Today’s post is by regular contributor Susan DeFreitas (@manzanitafire), an award-winning author, editor, and book coach. She offers a first 50-page review on works in progress for novelists seeking direction on their next step toward publishing.
Recently, while browsing through ebooks available via my Scribd subscription, I came across Sean D. Young’s Stick with It: A Scientifically Proven Process for Changing Your Life—For Good.
The author is the director of the UCLA Center for Digital Behavior, and in this book, he shares the principles behind lasting behavioral change, backed by cutting-edge science. It occurred to me as I read it that these strategies could be especially useful for anyone struggling to establish a regular practice, and for those who’ve taken a break from writing as well.
Young’s acronym for those behaviors that lead to lasting change is SCIENCE, and the first of the strategies he outlines is the first S in that acronym: Stepladders.
Often we’re often told to focus on our big dream, our vision of the end result, as a motivating force for changing our behavior, but Young notes that numerous case studies actually indicate that we’re better served by focusing on the small steps that will get us there, and the short-term goals we can celebrate along the way.
“For example,” Young says, “you could either make a resolution to lose ten pounds before a wedding next month, or you could plan to go to the gym today. How exciting is it to make a resolution to go to the gym today? Not very.”
It’s a lot more fun, he notes, to dream of the end result. But focusing entirely on that big dream can actually cause you to become discouraged and quit because that dream is too big or too far in the future. The author notes that we’re generally more motivated by the process of achieving short-term goals, which increase our sense of self-efficacy—basically, our sense that change is attainable.
For writers, the big dream is often crystal clear. We want to finish that book (the one we’ve written just a few chapters of). We want to land an agent (for the novel we have yet to revise). We want to land a book deal and become a bestseller (though we know our manuscript is still far from polished).

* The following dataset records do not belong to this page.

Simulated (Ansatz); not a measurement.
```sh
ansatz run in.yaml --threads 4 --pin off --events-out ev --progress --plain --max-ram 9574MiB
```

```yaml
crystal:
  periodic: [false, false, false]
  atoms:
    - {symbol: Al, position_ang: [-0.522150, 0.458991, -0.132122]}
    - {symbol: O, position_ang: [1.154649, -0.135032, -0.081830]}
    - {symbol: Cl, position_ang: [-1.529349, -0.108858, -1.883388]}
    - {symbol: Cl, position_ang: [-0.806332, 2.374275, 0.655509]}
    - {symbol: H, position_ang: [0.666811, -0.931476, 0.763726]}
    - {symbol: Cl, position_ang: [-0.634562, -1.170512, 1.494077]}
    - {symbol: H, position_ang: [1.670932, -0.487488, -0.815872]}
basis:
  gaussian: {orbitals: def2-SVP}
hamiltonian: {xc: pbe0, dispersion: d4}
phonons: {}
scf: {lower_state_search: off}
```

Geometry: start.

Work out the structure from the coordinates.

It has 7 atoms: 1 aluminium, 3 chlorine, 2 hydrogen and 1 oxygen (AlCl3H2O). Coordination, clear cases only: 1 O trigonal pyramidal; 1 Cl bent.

Focusing on the big dream in such cases may not actually be all that helpful.
What can be helpful is focusing on the steps we can take now to get there, and, just as importantly, making sure those steps are small enough.
As a book coach, I’ve had many clients who struggle to find the time to write, though time itself isn’t usually the issue. (After all, we all tend to find time to scroll through our social media feeds and watch our favorite TV shows.) The issue is that these writers have set the bar so high for themselves, in terms of establishing a writing practice, that they inevitably disappoint themselves.
These are the clients who are just setting off on their journey as writers but have decided they will write for two hours three times a week, or for an hour every day, or for five hours every Sunday. More often than not, they fail to meet those goals, because they’re trying to get there too quickly.
If this sounds like you, what you probably need is a series of smaller, more achievable short-term goals—or, in Young’s parlance, a stepladder.
For a new writer, here’s an example of what the steps in such a stepladder might look like:
1. Monday: Prewrite
Taking the time to make notes about your story, your characters, and what your vision for it is—not just at the level of the finished story, but at the level of Chapter One, Scene One—can do a lot to prime the creative pump, making the actual writing much easier. (Plus, brainstorming tends to create less of a sense of pressure than actually sitting down to write).
2. Wednesday: Write (20–30 minutes)
Many people feel like if they can’t dedicate at least an hour to their writing practice, there’s no point in even trying. But when you have a clear idea of what you’d like to achieve at the level of the scene or chapter (see above), it can be a lot easier to make use of a short burst of time. (If it helps to keep you from overthinking it, set a timer for yourself as a motivator to keep writing forward.)
3. Friday: Revise and Write Forward (30–40 minutes)
Many writers find it easier to revise than to draft, and smoothing back over the last section you wrote can help to create a “runway” for writing more. As you revise, remember: You’re not trying to perfect this section of your story, you’re just trying to make it a little better.
For a writer who’s struggling to dig back into a complete draft of a manuscript and revise, the steps on their stepladder might look different, but within the scope of that big project, each step will still be small. For example:
1. Week One: Full read-through of manuscript with notes and brainstorm
If you find yourself struggling to revise, a good place to start is to print out the full manuscript and do a full read-though of the manuscript as it stands, making a note of the big-picture issues you’re seeing. (Don’t get caught up in the small stuff, though, unless you know the story itself is already sound.) After you’ve gotten a handle on these, brainstorm: What are some fixes you can see for these issues?
2. Week Two: Read through with highlighters and chapter notes
From here, you might go back through the MS and note where the issues you’re seeing show up in the manuscript. If it helps, use a different color of highlighter to track each issue across the manuscript—and as you go, create a list of chapter notes, addressing the things that need to change in each chapter to complete your overall revision.
3. Week Three: Revise Chapter 1
Revise Chapter 1, based on your chapter notes. Remember, you don’t have to “perfect” that chapter—you just need to check off the items in your notes for revising that chapter.
Different strategies will work for different writers, and for those at different points in their development: For some, a daily word count goal is a great motivator, while others find it helpful to focus on a time-based one. The key to applying the science around Stepladders is simply to make your first step small enough to feel achievable, and, just as importantly, to celebrate the achievement of those small, short-term goals—because it’s in the process of looking back and realizing that you’ve hit your short-term goals that you’ll build that sense of self-efficacy.
Too often in the rush to achieve our big dreams, we overlook how far we’ve already come. Take the time to celebrate the small steps and the little victories—in time, they really can add up to big ones.